The ListList is similar to the triangle list except that only two points are needed to form a single line. Every two points creates a new line segment. The LineStrip is similar to a triangle strip except that only the last point from the previous line segment is needed to form another line.

Vertex Types

Each vertex that makes up the triangle contains the position data for where the triangle is in space, but it can also contain other data such as the color that the triangle should be, texture coordinates for textured triangles, or normal data for lighting calculations. XNA Game Studio provides several ways to build in vertex types that can be used when defining your triangles or lines. You can also create your own vertex types for more complex rendering scenarios.

Drawing Primitives

There are ways to render geometric primitives in XNA Game Studio. All four methods are provided by the GraphicsDevice class. The first two methods—DrawUserPrimitives and DrawUserIndexedPrimitives—both work by specifying an array of vertices and a primitive type to the GraphicsDevice, which, in turn, draws the primitives.

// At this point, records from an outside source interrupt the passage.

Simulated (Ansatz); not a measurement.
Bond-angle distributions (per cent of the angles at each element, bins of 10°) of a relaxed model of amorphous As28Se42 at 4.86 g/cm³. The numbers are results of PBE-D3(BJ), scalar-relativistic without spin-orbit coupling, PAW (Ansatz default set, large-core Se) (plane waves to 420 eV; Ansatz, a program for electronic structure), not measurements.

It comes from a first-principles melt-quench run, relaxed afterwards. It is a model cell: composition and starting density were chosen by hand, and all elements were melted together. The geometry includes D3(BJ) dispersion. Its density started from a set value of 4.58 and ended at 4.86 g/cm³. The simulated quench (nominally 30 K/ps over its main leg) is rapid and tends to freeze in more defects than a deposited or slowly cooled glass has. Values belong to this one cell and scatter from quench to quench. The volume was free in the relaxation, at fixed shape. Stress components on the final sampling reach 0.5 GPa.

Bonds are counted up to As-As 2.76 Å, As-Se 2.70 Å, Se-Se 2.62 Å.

The second two methods—DrawPrimitives and DrawIndexedPrimitives—use vertices that have been stored on the graphics hardware. Storing vertex data directly on the graphics hardware lowers drawing latency because the data needed to draw the geometry is already in memory in the graphics hardware near where the computations are occurring.

Along with vertex data, the two indexed methods—DrawUserIndexedPrimitives and DrawIndexedPrimitives—also use index values that are used to index into the vertex data. Instead of using the vertex data directly to draw the primitive, indexed vertices are defined using an offset into the vertex data. This saves space when multiple primitives use the same vertex.

DrawUserPrimitives

The easiest way to draw a primitive on the screen is to declare an array of vertices and pass these to the DrawUserPrimitive method. Along with the vertices, we create an instance of BasicEffect.

Define the following member variables in your Game class:

VertexPositionColor[] userPrimitives;
BasicEffect basicEffect;

Next, define the vertices and create a new instance of BasicEffect and set some of the properties. Add the following lines of code in your Game class LoadContent method:

// Create the verticies for our triangle
userPrimitives = new VertexPositionColor[3];
userPrimitives[0] = new VertexPositionColor();
userPrimitives[0].Position = new Vector3(0, 1, 0);
userPrimitives[0].Color = Color.Red;
userPrimitives[1] = new VertexPositionColor();
userPrimitives[1].Position = new Vector3(1, -1, 0);
userPrimitives[1].Color = Color.Green;
userPrimitives[2] = new VertexPositionColor();
userPrimitives[2].Position = new Vector3(-1, -1, 0);
userPrimitives[2].Color = Color.Blue;

// Create new basic effect and properites
basicEffect = new BasicEffect(GraphicsDevice);
basicEffect.World = Matrix.Identity;
basicEffect.View = Matrix.CreateLookAt(new Vector3(0, 0, 3),
                                       new Vector3(0, 0, 0),
                                       new Vector3(0, 1, 0));
basicEffect.Projection = Matrix.CreatePerspectiveFieldOfView(MathHelper.PiOver4,
                                              GraphicsDevice.Viewport.AspectRatio,
                                              0.1f, 100.0f);
basicEffect.VertexColorEnabled = true;

					  

After you create your vertices, you create an instance of BasicEffect. The World, View, and Projection properties are used in the vertex shader portion of the graphics pipeline to transform the input vertices to draw on the screen. For now, don’t worry about the specific values for these matrices. The VertexColorEnabled property is set to true to tell the BasicEffect to use the color from each vertex as the output value of the pixel shader.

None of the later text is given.